Quasi-normal modes, namely the complex frequencies encoding the linear response of resonators under tiny perturbations, have acquired major importance in recent years in different settings of physics, ranging from astrophysical and theoretical problems in gravitational physics to the study of scattering properties of optical nanoresonators. Beyond physics, the subject makes direct contact with the study of the spectral and dynamical properties of non-selfadjoint operators, a very active area of current research in applied and fundamental mathematics with direct applications in physics, from hydrodynamics and turbulence to non-Hermitian quantum mechanics. In spite of these converging complementary interests and “working knowledge”, research interchanges among the involved subcommunities seem quite scarce. In this setting, the central notion of Pseudospectrum provides a systematic framework furnishing a common arena to this interdisciplinary field of research, namely a crossroad in the physics and mathematics of open non-conservative systems.
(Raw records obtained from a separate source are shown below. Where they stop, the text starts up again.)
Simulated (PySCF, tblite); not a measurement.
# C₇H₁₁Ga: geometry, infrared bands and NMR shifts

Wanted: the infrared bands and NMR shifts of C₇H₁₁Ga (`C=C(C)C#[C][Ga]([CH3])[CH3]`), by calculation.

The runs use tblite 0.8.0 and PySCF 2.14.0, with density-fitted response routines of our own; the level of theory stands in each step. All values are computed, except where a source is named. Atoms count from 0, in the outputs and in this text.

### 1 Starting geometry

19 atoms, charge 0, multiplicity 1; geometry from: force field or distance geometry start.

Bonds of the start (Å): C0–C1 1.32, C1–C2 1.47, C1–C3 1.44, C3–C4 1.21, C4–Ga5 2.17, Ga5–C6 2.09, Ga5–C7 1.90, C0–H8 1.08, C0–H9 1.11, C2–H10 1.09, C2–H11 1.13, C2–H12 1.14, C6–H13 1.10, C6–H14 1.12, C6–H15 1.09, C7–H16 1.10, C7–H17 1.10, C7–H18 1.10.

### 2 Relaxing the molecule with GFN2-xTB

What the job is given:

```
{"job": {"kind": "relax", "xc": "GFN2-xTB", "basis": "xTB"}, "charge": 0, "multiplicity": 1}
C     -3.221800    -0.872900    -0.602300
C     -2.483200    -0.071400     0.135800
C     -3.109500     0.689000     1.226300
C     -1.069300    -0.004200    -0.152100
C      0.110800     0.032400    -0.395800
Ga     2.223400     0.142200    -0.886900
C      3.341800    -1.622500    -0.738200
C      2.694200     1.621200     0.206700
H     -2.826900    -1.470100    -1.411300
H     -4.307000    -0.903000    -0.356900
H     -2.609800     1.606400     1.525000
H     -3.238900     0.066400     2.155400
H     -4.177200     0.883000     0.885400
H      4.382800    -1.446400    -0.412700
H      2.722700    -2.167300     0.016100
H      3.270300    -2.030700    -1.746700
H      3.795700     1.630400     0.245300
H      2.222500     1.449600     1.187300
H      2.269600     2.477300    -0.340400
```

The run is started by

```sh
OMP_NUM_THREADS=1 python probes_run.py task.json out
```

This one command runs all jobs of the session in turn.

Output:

The general goal of this Research Topic is to bring to the front line of physics research the qualitative and quantitative features that are specific to systems whose dynamics is governed by non-selfadjoint operators. This generic goal is concretely articulated around the Pseudospectrum notion, a key concept in the spectral theory of non-selfadjoint (more generally, non-normal) operators. In this context, the main focus will be placed on the study of the structural stability of the spectrum of non-selfadjoint operators. In particular, the calculation of quasi-normal modes in a variety of physical scenarios provides a singularly timely problem. Indeed, the recent introduction of the Pseudospectrum in gravitation physics, namely in the study of the spectral instability of quasi-normal modes of black holes, has raised a number of questions that remain open and are urgent to answer in the context of astrophysical compact objects as sources of gravitational waves. Crucially, this research problem transcends the gravitational context making contact with other disciplines,
such as optics. Complementary to this main spectral instability focus, and taking the Pseudospectrum as a bridge to the broader setting of non-modal analysis largely developed in fluid and turbulence physics, attention will be placed to dynamical transients and pseudo-resonances. The ultimate goal is the threading of an interdisciplinary research community framed around the application of non-selfadjoint operator concepts and tools in physics.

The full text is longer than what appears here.